How Not To Blow Up the Balkans

Globe & Mail One way or another, Kosovo will become an independent state. The real question is how to get from here to there without blowing up the Balkans. The solution may lie in coaxing Kosovo's leaders into issuing the most limited and self-constraining declaration of independence in world history. Nominally part of Serbia, the territory has been administered by the United Nations since 1999, when the North Atlantic Treaty Organization bombed Serb positions and deployed peacekeepers to protect the province's majority Albanian population. In practice, Kosovo has been a separate state for eight years, under international authority. There is no realistic prospect of reintegrating Kosovo into Serbia. The local population is overwhelmingly opposed and will almost certainly fight to prevent it. The last thing the region needs is a return to ethnic bloodletting, which would be difficult to contain within Kosovo's boundaries. Last March, UN mediator Martti Ahtisaari proposed that the world body recognize Kosovo's sovereignty under strict conditions. An independent Kosovo would be required to grant extensive rights to its minority Serbian community, including special voting provisions in parliament, control over education policy and local government, and protection for religious and cultural sites. These standards would be enforced by a powerful international representative, backed by an international military force. Kosovo's leaders disliked this "supervised independence" formula but, in the end, were willing to accept it. Belgrade, however, rejected the proposal because it would have formalized Kosovo's de facto separation. Last month, Serbia's traditional ally, Russia, prevented the UN Security Council from approving the plan. Mr. Ahtisaari's prescription remains the best answer for Kosovo and the region. It recognizes both the practical impossibility of restoring Serbian rule in Kosovo and the importance of addressing the fears and needs of ethnic Serbs living in the territory. For these reasons, the plan is backed by the United States, Canada, the European Union, NATO and UN Secretary-General Ban Ki-moon.

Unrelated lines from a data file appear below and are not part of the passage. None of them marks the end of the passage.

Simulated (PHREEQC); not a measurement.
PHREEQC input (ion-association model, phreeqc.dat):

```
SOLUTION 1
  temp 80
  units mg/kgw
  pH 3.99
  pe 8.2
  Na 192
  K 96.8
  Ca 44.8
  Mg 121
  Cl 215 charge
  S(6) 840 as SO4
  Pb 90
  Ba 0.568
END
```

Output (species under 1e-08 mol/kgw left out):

There is a growing movement to implement the plan without Russia's support, which means working around the UN. But this is more easily said than done. The international mission that governs Kosovo is an appurtenance of the Security Council, and the UN still has legal authority over the province. It is not clear how Kosovo's supporters would effect a transition to a new arrangement without the council's approval.

Further, the process of recognizing Kosovo's independence, and setting conditions for the rights and protection of the Serb minority, would be awkward without UN endorsement. A Security Council resolution would serve the dual purpose of signalling international recognition of Kosovo's sovereignty and reassuring jittery ethnic Serbs by constraining the exercise of that sovereignty.

The best option is to work through the UN. But that would require Moscow's acquiescence, which is very unlikely. Russian President Vladimir Putin is infuriated by U.S. plans to base anti-ballistic missile interceptors and radar in the Czech Republic and Poland (in what used to be the Soviet sphere of influence) and is flexing Russia's muscles on the Kosovo issue.

Washington could explore alternative missile defence arrangements that would not require interceptors in Eastern Europe. Russia might then "coincidentally" revisit its position on Kosovo. Such deals are the stuff of geopolitics, but compromise is not the hallmark of George W. Bush's administration. And it is not clear whether the Russians would bite.

So what options are left? Belgrade's and Kosovo's leaders have agreed to hold four more months of negotiations, but no one is under any illusion that they will be successful. The last round of talks, which lasted more than a year, never came close to an agreement, and there is no sign the parties have changed their views. The Albanians will accept nothing less than formal independence, something the Serbs refuse to countenance.

Time is limited. Every recent UN report from Kosovo has noted that frustrations are mounting to alarming levels in the Albanian population and that the status quo is unsustainable. Kosovo's leaders seem poised to declare independence. That could provoke clashes between Serbs and Albanians over land and property that could easily escalate.

For now, Kosovo's leaders appear willing to wait until the new talks conclude (in early December) before taking any unilateral action. But if the negotiations end in failure, as they probably will, pressure within Kosovo for independence will be acute, perhaps even uncontainable.

At that point, assuming no last-minute flexibility from Russia or Serbia, the least dangerous strategy might be to persuade Kosovo's leaders to incorporate all the elements of the Ahtisaari plan directly into their declaration of independence - including the extraordinary protections for Serbs and the international monitoring presence. In exchange, countries backing the Ahtisaari formula would quickly recognize Kosovo's sovereignty.

It is not the ideal solution, but it would be better than the most likely alternative: a unilateral and unconditional declaration of independence - and a recipe for chaos.

Never before has an independence proclamation included a long list of self-binding conditions. Never has a country made its own sovereignty contingent on the presence of foreign monitors and soldiers. Yet, this unusual arrangement - a declaration of quasi-independence - may offer the best hope for a stable Kosovo if the UN is unable to act.